How can you win market share when consumer confidence dips?

14th Jul 2016

Consumer confidence is at an all time low. The words no retailer wants to wake up to. But the post Brexit reality hit hard when GfK released interim data from the week following the vote to leave the EU.

Many of the business leaders I have spoken to agree that while the negotiations go on, there is really nothing else for it but to get on with things. If we speculate on recession we will only talk ourselves into one.

While there is some optimism that consumers will eventually come round to the same conclusion, retailers know they will need to work hard and compete for the pound in the pocket.

That’s especially true when you consider the numerous pieces of research published this year showing a new trend emerging - people are looking for experiences rather than things. Good news if you are in the business of entertainment and running large sports, music theatre venues, and theme parks.

However, I don’t think it matters if you are entertainment or retail. You will have to persuade people though the door and to the gates, and then entice them to buy.

What’s clear from the analysis we have done is that those merchants that can adapt to the change in consumer buying patterns and understand which promotions attract shoppers will be the winners.

That’s not to say that promotions are the only way to win customers over. Far from it. A great deal of effort will need to go into the customer experience from making it very easy to purchase online, to training staff so they deliver great service every time, to having the stock people want at a price that is great value. 

NPS and voice of the customer have always been a good starting point when it comes to consumer experience. It’s a good way to hear directly from people about what they think and what makes them decide to do something, or not as the case maybe.

Look at the very simple innovation Tesco has just launched that reflects how they have listened to feedback – multi packs of chicken breast that come individually wrapped to reduce waste. So simple and a change that will drive sales.

But I can’t imagine Tesco believes that an innovation like that will change the sales performance of the company.

For that they will need quantitative insight as well. The nitty gritty data that shows how the ‘buy one chicken get a free curry sauce’ promotion performs is what will really help them plan offers that are relevant, timely and drive market share.

We know offers drive sales. There’s no question about it. But they only drive sales, and more crucially loyalty, if you can show the customer what else is worth adding to their basket, and therefore why it’s worth returning. Ultimately that’s how you’ll ensure the promotions you run to attract new people who are profitable. There really is no point investing in offers if when they come to an end you find it didn’t pay off.

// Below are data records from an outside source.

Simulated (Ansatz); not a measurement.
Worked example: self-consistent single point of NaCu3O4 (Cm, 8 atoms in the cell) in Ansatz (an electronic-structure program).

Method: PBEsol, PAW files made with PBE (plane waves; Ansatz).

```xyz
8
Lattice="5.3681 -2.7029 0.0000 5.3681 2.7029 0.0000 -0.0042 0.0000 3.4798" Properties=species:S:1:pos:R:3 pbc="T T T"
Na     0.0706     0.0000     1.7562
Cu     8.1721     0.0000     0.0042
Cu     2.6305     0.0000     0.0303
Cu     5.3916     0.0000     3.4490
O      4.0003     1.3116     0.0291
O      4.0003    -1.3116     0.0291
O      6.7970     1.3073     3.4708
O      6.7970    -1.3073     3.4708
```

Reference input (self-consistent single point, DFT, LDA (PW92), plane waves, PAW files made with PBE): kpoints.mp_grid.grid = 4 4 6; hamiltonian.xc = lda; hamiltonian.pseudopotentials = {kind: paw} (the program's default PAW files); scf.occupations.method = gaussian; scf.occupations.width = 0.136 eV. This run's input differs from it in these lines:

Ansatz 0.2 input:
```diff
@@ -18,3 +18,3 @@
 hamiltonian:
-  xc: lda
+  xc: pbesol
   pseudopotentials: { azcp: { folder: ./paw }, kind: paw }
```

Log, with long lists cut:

That’s why real-time quantitative analysis is so critical. The ability to see, while the promotion is running, how it is performing, see which stores have a good response to the promotion, and work out if you need to advertise it harder near the stores that don’t, or even if you should just drop it entirely and try something else.

As trading gets tough, it’s this sort of real-time insight that can build a brand and loyalty. One that is known by its customers for getting it right. One that anticipates what you want, when you will want it and at a price you expect.

Only by blending quantitative and qualitative insight will you stand a chance of competing with a winning strategy.